Don't miss this one!
Thanks to the ingenious William Irish/Cornell Woolrich original short story (published in 1943),this Monogram quickie is actually worth seeing. It has an excellent screenplay by Steve Fisher and topnotch direction by William Nigh. Adding to the tautly suspenseful script, cinematographer Mack Stengler has really excelled himself with fine compositions and moody lighting that gives all the movie's compositions a wonderfully rich, glossy sheen.
Ah! No wonder the movie is so good. The producer is Walter Mirisch, a man of great taste who has brought out the best in his cast, headed by Don Castle, Elyse Knox and Regis Toomey.

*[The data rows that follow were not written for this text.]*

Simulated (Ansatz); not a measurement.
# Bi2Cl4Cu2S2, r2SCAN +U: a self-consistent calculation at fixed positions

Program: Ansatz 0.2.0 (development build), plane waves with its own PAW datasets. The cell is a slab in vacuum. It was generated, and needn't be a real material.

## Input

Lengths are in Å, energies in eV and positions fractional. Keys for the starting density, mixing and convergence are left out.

Another masterstroke is that Mirisch hired Otho Lovering to "supervise" the film editing. In other words, Lovering was actually on the set to supervise compositions and advise Stengler, leaving Nigh free to concentrate on the actors.
Using music by Frederick Chopin for the score was yet another ingenious way to save money and yet enhance the movie's appeal.
A lost' film noir resurfaces and betters its expectations
A film noir that was all but lost but recently resurfaced, I Wouldn't Be In Your Shoes brings yet another of Cornell Woolrich's paranoiac nightmares to the screen. Don Castle, a hoofer on his uppers, shares a cramped room in a New York boarding house with his wife and sometime partner Elyse Knox. While he frets in his bathrobe, a fifth of gin on the bed-table, she entertains gentlemen at a buck-a-dance academy. One night, he hurls his good tap shoes (actually, his only pair of shoes) out the window at some randy cats. When he goes to retrieve them, they aren't there, but mysteriously reappear outside his door next morning.
Next thing, he's hauled in for the murder of a reclusive old miser in the neighborhood. The impression of one of his shoes clinches the conviction (and it doesn't help that he just happened to find a wallet stuffed with the old-style bills the victim hoarded). He's waiting for his execution as the movie opens, and most of the story gets told through flashbacks.
The third major character is a cop, Regis Toomey, who had met Knox at the tango palace and taken a shine to her. Desperate to clear her husband, she feigns reciprocation of Toomey's interest so he'll help her out. Toomey's another example of the obsessive, stalking cop, created by Laird Cregar in I Wake Up Screaming (1942) and reprised by Richard Boone in its remake Vicki (1953). He breaks a new development in the case by finding the tenant of another room within shoe-shot of Castle's, but this proves to be only a rather tasty red herring. As the clock ticks down to midnight and curtains for Castle, Knox stumbles upon the clue that cracks the case....
Many forgotten films from the noir cycle turn out to be just what one might suspect: hackneyed, humdrum crime programmers. But, like Decoy, I Wouldn't Be In Your Shoes surprises by its competence. The dancing couple exude appeal, Toomey and the other cops offer acting rather than shtik, and the plot unfurls with reasonable deftness. It even looks good. As a restoration to the noir canon, it's more than welcome.